I've tried this problem quite a few times but I can't seem to get it right.
A large tank contains 60 litres of water in which 23 grams of salt is dissolved. Brine containing 15 grams of salt per litre is pumped into the tank at a rate of 8 litres per minute. The well mixed solution is pumped out of the tank at a rate of 2 litres per minute.
(a) Find an expression for the amount of water in the tank after t minutes.
(b) Let x(t) be the amount of salt in the tank after t minutes. Which of the following is a differential equation for x(t)?
EDIT: I totally misread part (a) and thought it was asking for an equation for the amount of salt in the tank. I do still need help finding x(t), since I need it for the next question.
I'm assuming I have to find (b) before I can answer (a). I found the differential equation to be
$$\frac{dx}{dt}=120-\frac{2 x(t)}{60+6t}$$
which was correct. Since this is a linear first order DE, I found the integrating factor
$$m(x)=e^{\int\frac{2}{60+6t} dt}$$
$$m(x)=e^{\frac{1}{3}\int\frac{1}{10+t} dt}$$
$$m(x) = e^{\frac{1}{3} ln(10+t)}$$
$$m(x) = (10+t)^{\frac{1}{3}}$$
Multiplying the DE by this gives
$$\int ((10+t)^{1/3}x(t))'= \int 120*(10+t)^{1/3}$$
$$(10+t)^{1/3}x(t)=120(\frac{3}{4}(10+t)^{4/3}+C)$$
$$\therefore x(t) = \frac{120(\frac{3}{4}(10+t)^{4/3}+C)}{10+t)^{1/3}}$$
Using the inital value $x(0)=23$, since 23 grams of salt is dissolved in the tank initially, I found C to be
$$23 = \frac{120(\frac{3}{4}(10+0)^{4/3}+C)}{10+0)^{1/3}}$$
$$C = \frac{23}{900}$$
Subbing this into the equation and simplifying gives the final answer
$$x(t) = \frac{120(\frac{3}{4}(10+t)^{4/3}+\frac{23}{900})}{(10+t)^{1/3}}$$
$$x(t) = \frac{90(10+t)^{4/3}+\frac{46}{15}}{(10+t)^{1/3}}$$
Which wasn't correct.
EDIT: Also, I should add, I only have one try left on the above question, but the next question is
In Problem #8 above the size of the tank was not given. Now suppose that in Problem #8 the tank has an open top and has a total capacity of 192 litres. How much salt (in grams) will be in the tank at the instant that it begins to overflow?

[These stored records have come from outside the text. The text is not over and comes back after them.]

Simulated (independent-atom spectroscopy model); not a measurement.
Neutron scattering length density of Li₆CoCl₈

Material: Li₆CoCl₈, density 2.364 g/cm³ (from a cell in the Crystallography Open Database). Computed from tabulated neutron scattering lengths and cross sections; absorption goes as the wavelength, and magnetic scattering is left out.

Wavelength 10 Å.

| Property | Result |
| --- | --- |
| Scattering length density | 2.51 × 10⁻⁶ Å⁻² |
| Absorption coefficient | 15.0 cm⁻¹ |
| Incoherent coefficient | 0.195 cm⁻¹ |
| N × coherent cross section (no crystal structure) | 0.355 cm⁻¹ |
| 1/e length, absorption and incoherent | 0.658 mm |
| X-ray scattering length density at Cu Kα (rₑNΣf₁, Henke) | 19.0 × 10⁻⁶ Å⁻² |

Since there is 60L in the tank initially, and the contents if increasing at 6 L/min, I found t with the equation
$$60+6t = 192$$
$$t = 22$$
I never actually entered the above equation, so I'm not 100% sure that it's incorrect, but I entered $x(22) = 2880.97$ into this question and it was incorrect.
Best Answer
When you solve for $C$, you should get $$ 23 = \frac{120(\frac{3}{4}(10+0)^{4/3}+C)}{(10+0)^{1/3}} = \frac{120\left(\frac{3}{4} \cdot 10^{4/3}+C\right)}{10^{1/3}} $$ hence, $$ C = \frac{23 \cdot 10^{1/3}}{120} - \frac{3}{4} \cdot 10^{1/3} $$